This latest move is reportedly part of an effort to tackle Iran’s budget deficit. In this sense it may be viewed as part of Iranian President Hassan Rouhani’s effort to address issues of the national economy without necessarily addressing the underlying problems of growing poverty and unemployment.

The Kuwait Times reports that the April 2014 subsidy cuts prompted no major unrest, even though some prior price increases had done so. But since that time there have been growing expressions of dissent with respect to the economic situation faced by the vast majority of Iranian laborers and public servants.

In April and early May, mass protests by Iranian teachers took place in numerous Iranian cities to call attention to the poor living standards for that profession. The pay for teachers stands to further decline in real terms in light of a national budget that fails to raise wages in line with the rate of inflation. Working class Iranians staged similar protests on International Workers’ Day, May 1, as well as supporting the teachers’ movement.

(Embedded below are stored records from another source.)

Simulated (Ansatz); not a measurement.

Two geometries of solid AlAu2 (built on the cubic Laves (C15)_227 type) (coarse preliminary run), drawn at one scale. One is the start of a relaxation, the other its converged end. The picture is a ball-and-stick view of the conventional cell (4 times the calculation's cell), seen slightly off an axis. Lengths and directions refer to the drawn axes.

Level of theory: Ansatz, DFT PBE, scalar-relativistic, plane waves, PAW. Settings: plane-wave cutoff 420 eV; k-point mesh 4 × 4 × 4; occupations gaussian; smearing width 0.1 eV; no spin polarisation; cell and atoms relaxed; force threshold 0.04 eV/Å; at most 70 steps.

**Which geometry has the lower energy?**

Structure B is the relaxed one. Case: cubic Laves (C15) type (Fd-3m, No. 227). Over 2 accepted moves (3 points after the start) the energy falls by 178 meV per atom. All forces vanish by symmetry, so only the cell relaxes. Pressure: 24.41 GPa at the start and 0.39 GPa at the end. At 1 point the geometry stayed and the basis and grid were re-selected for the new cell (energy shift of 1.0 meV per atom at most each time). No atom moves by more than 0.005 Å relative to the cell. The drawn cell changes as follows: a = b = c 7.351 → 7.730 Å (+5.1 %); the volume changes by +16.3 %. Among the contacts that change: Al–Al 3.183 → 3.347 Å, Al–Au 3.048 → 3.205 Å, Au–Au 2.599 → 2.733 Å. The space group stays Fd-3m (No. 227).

These protests have also highlighted disaffection with the Rouhani administration’s failure to live up to other campaign promises not directly related to the economic situation. Iranian security forces attempted to suppress worker and teacher protests both at the point of organization and during demonstrations. In response, teachers broadened their message to include demands for the release of teacher activists who had been taken as political prisoners owing to their organizing and public statements.

The relative lack of domestic outcry over the 2014 price increases may be attributed in part to the persistence of optimism in some circles about the Rouhani administration, which had been elected the prior year – an event that was described by some Western policymakers as a victory for moderation.

But since that time, unemployment and poverty have grown even as a small Iranian upper class has secured greater and more conspicuous wealth. Simultaneously, political imprisonment and government repression have continued unabated and the application of the death penalty has continued to expand, with Iran on track to exceed 1,000 executions in the year 2015.

The Human Rights Activists News Agency reported on Sunday that there had been at least 21 executions that went unreported in the period between May 5 and May 19.

These problems have been widely highlighted by international rights groups and by activists inside of Iran. And this has certainly contributed to worsening disaffection with the Rouhani administration, in addition to the already strong domestic opposition to the regime as a whole. With poverty and unemployment as hot button issues and sources of domestic pain, the end of gasoline subsidies may not pass without major dissent in the present instance.

An essay published in Payvand Iran News points to still further overlap between general disaffection with Rouhani and the recent economic travails of the vast majority of the Iranian population. In it, Drake University economics professor Ismael Hossein-zadeh claims that uncertainty about the nuclear negotiations between Iran and the P5+1 group of nations has been a major driving factor behind the current Iranian recession.

Potential investors and employers in Iran are receiving consistently mixed signals about the status of those negotiations and the prospects for them successfully ending with the elimination of international economic sanctions against the Islamic Republic.

These mixed signals were further highlighted on Monday when the Associated Press reported that chief Iranian nuclear negotiator Abbas Araqchi had claimed that Iran was prepared to provide “managed access” to Iranian military sites for inspectors from the International Atomic Energy Agency. Although such carefully controlled inspections still fall far short of the “anytime, anyplace” criteria held up by many critics of the P5+1’s negotiating positions, even this concession on Araqchi’s part contradicts the statements by the nation’s military leaders and by Supreme Leader Ayatollah Ali Khamenei, the final authority on all matters of Iranian policy.

Although Hossein-zadeh contradicts many Western analysts by suggesting that sanctions relief may not materialize at all, his essay seems to agree in other respects with critics of Iran’s fundamental political and economic structures. He points out, for instance, that President Rouhani’s economic plans evidently include no provision for curtailing the “incestuous business relationship between” banks and oligarchs, most of whom are closely affiliated with the regime and particularly with the Iranian Revolutionary Guard Corps.

Because such essential underlying factors have not been addressed, Hossein-zadeh finds that Rouhani’s limited economic initiatives, including increased prices and uprooted subsidies, have put domestic agriculture and industry in such peril that the elimination of subsidies could actually drive many Iranian farms and companies out of business.